The district court concluded that discretion remains with the local authorities whether or not to erect the warning signs urged to be necessary in this case. According to the district court's reasoning, conformity with the state-approved manual and specifications becomes important only after the decision to erect a sign is made. The district court reviewed provisions of the Manual on Uniform Traffic Control Devices to substantiate its conclusion that placement of warning signs is left to the discretion of the governing authority. See sections 1A-3 (Engineering Study Required), 1A-4 (Meanings of "Shall," "Should" and "May"), 2C-1 (Application of Warning Signs), 2C-4 (Turn Sign), and 2C-9 (Large Arrow Sign). We quote section 1A-3 of the manual:*788 "The decision to use a particular device at a particular location should be made on the basis of an engineering study of the location. Thus, while this Manual provides standards for design and application of traffic control devices, the Manual is not a substitute for engineering judgment. It is the intent that the provisions of this Manual be standards for traffic control devices installation, but not a legal requirement for installation." (Emphasis supplied.)
It would not be profitable to quote extensively from the Manual, but two further provisions serve to illustrate our point of divergence from the reasoning of the district court. Section 2A-1 provides:"Signs should be used only where warranted by facts and field studies. Signs are essential where special regulations apply at specific places or at specific times only, or where hazards are not self-evident." (Emphasis added.)

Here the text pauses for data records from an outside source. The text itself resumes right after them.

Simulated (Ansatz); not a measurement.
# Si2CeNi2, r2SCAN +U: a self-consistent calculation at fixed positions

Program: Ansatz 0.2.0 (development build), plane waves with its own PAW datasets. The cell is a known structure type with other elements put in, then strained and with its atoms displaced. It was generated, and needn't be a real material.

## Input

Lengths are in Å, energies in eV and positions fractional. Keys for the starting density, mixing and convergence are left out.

Section 2C-5 provides:"The Curve sign ... is intended for use where engineering investigations of roadway, geometric, and operating conditions show the recommended speed on the curve to be in the range between 30 and 60 miles per hour and equal to or less than the speed limit established by law or by regulation for that section of highway. Additional protection may be provided by use of the Advisory Speed plate."
It is apparent from our reading of the Manual on Uniform Traffic Control Devices that state and local highway engineers are guided by rather detailed recommendations in placement of warning signs. The question becomes whether those employees are exercising discretion within the meaning of the KTCA or merely exercising professional judgment within established guidelines. Cases construing the Federal Tort Claims Act have made such a distinction. See, e.g., Barton v. United States, 609 F.2d 977 (10th Cir.1979); Jackson v. Kelly, 557 F.2d 735 (10th Cir.1977); Downs v. United States, 522 F.2d 990 (6th Cir.1975); In re Air Crash Disaster Near Silver Plume, Colo., 445 F. Supp. 384.
Our court was confronted with the nature of the discretionary function in the KTCA in Robertson v. City of Topeka, 231 Kan. 358. There the court concluded it is the nature and quality of the discretion exercised which should be our focus of attention rather than the status of the employee exercising that discretion. That reasoning is equally applicable to the signing exception. K.S.A. 1981 Supp. 75-6104(g). The test is whether the judgments of the government employee are of the nature and quality which the legislature intended to put beyond judicial review. For the guidance *789 of the bench and bar the court in Robertson, citing Downs v. United States, 522 F.2d at 997, said as follows:"In Downs, the survivors of victims who died in an airplane hijacking alleged an FBI agent's negligence in handling the situation caused the deaths. The government argued the actions of the agent fell within the discretionary function exception. The court noted that `[j]udgment is exercised in almost every human endeavor' (522 F.2d at 995), so that factor alone cannot be determinative of immunity. The court determined the intent of the federal act to be protection at the policy formulation level. 522 F.2d at 996. Since handbook procedures had been developed for use in responding to a hijacking, the agent's actions were not within the discretionary function exception." 231 Kan. at 361.
We believe professional judgment rather than governmental discretion is at issue in the case at bar. Our conclusion is buttressed by reference to the Maintenance Manual on Signs and Markers for Highways in Kansas, a manual prepared by the State Highway Commission of Kansas from the Manual on Uniform Traffic Control Devices. Arlen Tappan, the Highway Marking Engineer for the Kansas Department of Transportation, testified in his deposition:"Q. As far as determining what signs are located at what locations on State highway systems, is that your responsibility?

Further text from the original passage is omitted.